Russian Rules

Jamie Dettmer from Donetsk:

Shortly before separatist leaders here declared a huge majority had voted in a referendum to break from Ukraine, their press spokeswoman had chortled at the idea that a result would be declared a mere three hours after polling stations closed.

“Are you crazy? How would we have time to count the ballots?” said Claudia.

Precisely, how indeed? But then despite a series of opinion polls over the past few weeks showing only a minority of eastern Ukrainians wanted to follow the example of the Black Sea peninsula and secede, the plebiscite in Donetsk—one of two of Ukraine’s easternmost regions voting Sunday—was always a foregone conclusion.

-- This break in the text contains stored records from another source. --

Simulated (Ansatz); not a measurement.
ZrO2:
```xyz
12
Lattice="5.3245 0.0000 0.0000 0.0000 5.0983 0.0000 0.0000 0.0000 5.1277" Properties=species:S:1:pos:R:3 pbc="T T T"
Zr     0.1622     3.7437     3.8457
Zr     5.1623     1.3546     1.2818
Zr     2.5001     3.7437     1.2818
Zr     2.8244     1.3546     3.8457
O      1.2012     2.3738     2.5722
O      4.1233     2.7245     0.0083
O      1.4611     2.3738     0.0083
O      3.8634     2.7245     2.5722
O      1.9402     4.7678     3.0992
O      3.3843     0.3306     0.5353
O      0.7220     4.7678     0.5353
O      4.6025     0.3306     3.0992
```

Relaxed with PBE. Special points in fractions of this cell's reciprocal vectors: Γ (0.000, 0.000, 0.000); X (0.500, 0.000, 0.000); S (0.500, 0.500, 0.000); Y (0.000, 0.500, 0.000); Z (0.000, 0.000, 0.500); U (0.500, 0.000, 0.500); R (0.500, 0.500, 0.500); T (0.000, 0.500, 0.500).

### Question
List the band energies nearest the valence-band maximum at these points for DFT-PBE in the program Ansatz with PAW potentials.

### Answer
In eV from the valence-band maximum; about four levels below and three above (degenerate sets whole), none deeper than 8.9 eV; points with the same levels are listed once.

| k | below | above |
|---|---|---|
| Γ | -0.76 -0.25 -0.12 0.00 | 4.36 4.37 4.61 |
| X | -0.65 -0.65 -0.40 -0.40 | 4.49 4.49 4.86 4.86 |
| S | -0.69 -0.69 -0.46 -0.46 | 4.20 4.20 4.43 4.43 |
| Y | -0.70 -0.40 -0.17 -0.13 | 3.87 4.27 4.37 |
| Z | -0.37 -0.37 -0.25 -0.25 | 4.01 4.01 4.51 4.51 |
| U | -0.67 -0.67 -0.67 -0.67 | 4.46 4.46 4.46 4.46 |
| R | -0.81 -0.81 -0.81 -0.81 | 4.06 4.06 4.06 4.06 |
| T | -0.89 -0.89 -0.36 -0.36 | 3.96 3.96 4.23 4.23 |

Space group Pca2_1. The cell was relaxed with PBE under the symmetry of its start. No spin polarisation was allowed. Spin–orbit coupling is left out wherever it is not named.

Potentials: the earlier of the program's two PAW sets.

The procedures in the plebiscite managed by Denis Pushilin, a former casino croupier who is the co-chairman of the self-proclaimed Donetsk People’s Republic, followed the Kremlin's house rules: the cynical strategies and plays of Russian-style “managed democracy,” not the electoral models outlined by organizations such as the United Nations or the International Foundation for Electoral Systems.

The separatists used all the now familiar techniques—including weeks of armed and thuggish intimidation, the abductions and murder of opponents, multiple voting, pre-filled ballot papers, adding names to an incomplete electoral roll and allowing anyone who turned up at a polling station with a Ukrainian passport in hand to cast a ballot.